Recurrent Neural Networks encoder and decoder systems for text summarization have been achieved high scores on short input or output texts. But for a long texts these systems often produce not coherent phrases, which often repeat themselves. In this paper I present my approach to this problem by solution based on deep learning model and a training method that combines supervised learning for word prediction, as well as reinforcement learning. I evaluate this model on the modified CNN dataset. My model obtains a 43.31 ROUGE 1-gram metric on the CNN dataset.
1. Introduction
Text summarization is very important task in Natural Language Processing, since it compresses text, and this compressed text we can use for whole range of other purposes. Two main approaches for text summarization solution are: 1) with the use of copying certain parts of the input text; 2) generation of new sentences, which could come as rephrasing or using words which are different then that from the input text.

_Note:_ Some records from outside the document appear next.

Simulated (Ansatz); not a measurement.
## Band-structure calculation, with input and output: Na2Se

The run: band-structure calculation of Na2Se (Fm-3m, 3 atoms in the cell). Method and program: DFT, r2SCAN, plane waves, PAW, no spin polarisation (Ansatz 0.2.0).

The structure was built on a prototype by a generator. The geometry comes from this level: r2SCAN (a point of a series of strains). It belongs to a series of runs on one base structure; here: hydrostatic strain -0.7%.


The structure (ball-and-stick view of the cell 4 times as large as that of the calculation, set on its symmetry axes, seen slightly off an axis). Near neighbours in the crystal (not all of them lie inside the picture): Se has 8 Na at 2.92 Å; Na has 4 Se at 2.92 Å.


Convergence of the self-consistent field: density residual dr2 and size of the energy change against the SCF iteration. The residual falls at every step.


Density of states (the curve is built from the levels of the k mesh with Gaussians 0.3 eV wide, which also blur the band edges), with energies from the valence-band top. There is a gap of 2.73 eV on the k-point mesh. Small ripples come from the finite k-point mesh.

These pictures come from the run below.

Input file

Deep learning systems which are based on an attentional encoder and decoder models for machine translation are able to generate text summaries with high ROUGE metric. The negative side of this approach is that it is usable only on very short texts (usually 1 or 2 sentences long). With using much longer input text, scientists receive bad result which is usually output text with unnatural for human understanding summary, which also contains repeating phrases.
I this paper I present a new text summarization system that gives high result on the modified CNN dataset. I will describe my key attention mechanism, and to get rid of the repeating phrases I will use an intra-temporal attention in the encoder component which memorizes prior attention weights for each of input tokens, as well as using a sequential intra-attention sub-system in the decoder component, which cleans the output by considering the words which have been already generated by the decoder.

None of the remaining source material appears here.